Move over "Dreamcatcher." You tried to be the most convoluted
picture of 2003, but already you've bitten the dust. Hello, "Basic,"
whose plot is anything but. A picture almost as enigmatic as
Alain Resnais's terminally puzzling 1961 feature "Last Year at
Marienbad," begins sharply, showing its good intentions, but as
John McTiernan moves to develop the plot, he's done in by James
Vanderbilt's script one which looks as though it were written by a
committee of eight. "Basic," which comes across ultimately like
something out of Agatha Christie "One of you in this room is
guilty and I'm going to tell you who" is so baffling throughout that
by the conclusion we wonder how a story with a superficial
premise should have pushed our confusion buttons yet offered so
little in the way of a satisfactory resolution.
As though deliberately trying to muffle scripter Vanderbilt's
dialogue, McTiernan keeps the hurricane-strength rain pouring
down and the music intrusive on the part of the story that takes
place in Panama, a country which plays host to a group of rough-
tough trainees for the American Ranger program. Under the
hostile and gritty command of Sergeant West (Samuel L.
Jackson) whom everyone hates and has a right to do so given the
way he works the men carrying the 80-pound packs, a group of
uniformed men who are not clearly individualized throughout the
Panama scenes grimly accept the orders of the officer. When the
men do not appear at a point of pickup, Commander Styles (Tim
Daly) prowls about in his chopper to locate them when suddenly
he witnesses Dunbar (Brian Van Holt) carrying a wounded man,
Kendall (Giovanni Ribisi), followed by an exchange of gunfire
among the trainees resulting in more than one death.
"Basic" proceeds in Rashomon fashion as first the attractive but
seemingly constipated Capt. Julia Osborne (Connie Nielsen) tries
to get information from Dunbar and is forced at the suspect's
request to call in a former ranger, Hardy (John Travolta), now a
DEA agent being investigated for bribe-taking, who gets Dunbar to
start talking but whose story does not tally with that of another
survivor, Kendall (Giovanni Ribisi).
There is little of the "Caine Mutiny Court Martial" motif in the
story. Rather "Basic" is a mystery which has both Hardy and
Osborne throwing metaphoric daggers at each other while, while
Hardy alternates between putting the make on the pretty officer
and finding out which of the surviving recruits is telling the truth.
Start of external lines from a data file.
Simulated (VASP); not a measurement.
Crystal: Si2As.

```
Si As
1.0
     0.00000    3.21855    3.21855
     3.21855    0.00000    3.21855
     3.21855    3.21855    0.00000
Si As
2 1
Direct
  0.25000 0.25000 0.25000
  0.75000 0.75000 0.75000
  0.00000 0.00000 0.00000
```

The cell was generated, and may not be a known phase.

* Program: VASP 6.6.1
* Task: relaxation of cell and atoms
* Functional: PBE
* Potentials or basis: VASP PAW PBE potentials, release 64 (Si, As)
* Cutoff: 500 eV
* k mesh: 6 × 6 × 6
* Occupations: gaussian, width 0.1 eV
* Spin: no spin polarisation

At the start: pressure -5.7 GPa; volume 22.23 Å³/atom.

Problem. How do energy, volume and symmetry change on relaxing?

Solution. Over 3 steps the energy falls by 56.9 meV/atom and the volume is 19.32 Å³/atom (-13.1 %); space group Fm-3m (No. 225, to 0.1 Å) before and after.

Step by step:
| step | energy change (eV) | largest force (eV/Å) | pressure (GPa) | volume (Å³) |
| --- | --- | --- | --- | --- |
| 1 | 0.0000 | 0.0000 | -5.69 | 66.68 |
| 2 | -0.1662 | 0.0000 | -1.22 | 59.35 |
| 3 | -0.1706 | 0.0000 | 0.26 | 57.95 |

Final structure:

The film is well acted by people who are bogged down in a tale
that seems to be all about developing and developing and
developing with no apparent thrust toward reaching a conclusion.
Since this is not a satiric take at the U.S. armed forces (go to
"Buffalo Soldiers" for that), not a suspenseful courtroom escape
like "The Caine Mutiny Court Martial," we suspect by midpoint that
director John McTiernan and writer James Vanderbilt are satisfied
with nothing more than pulling our audience chains while providing
a startling conclusion that leaves too many question unanswered.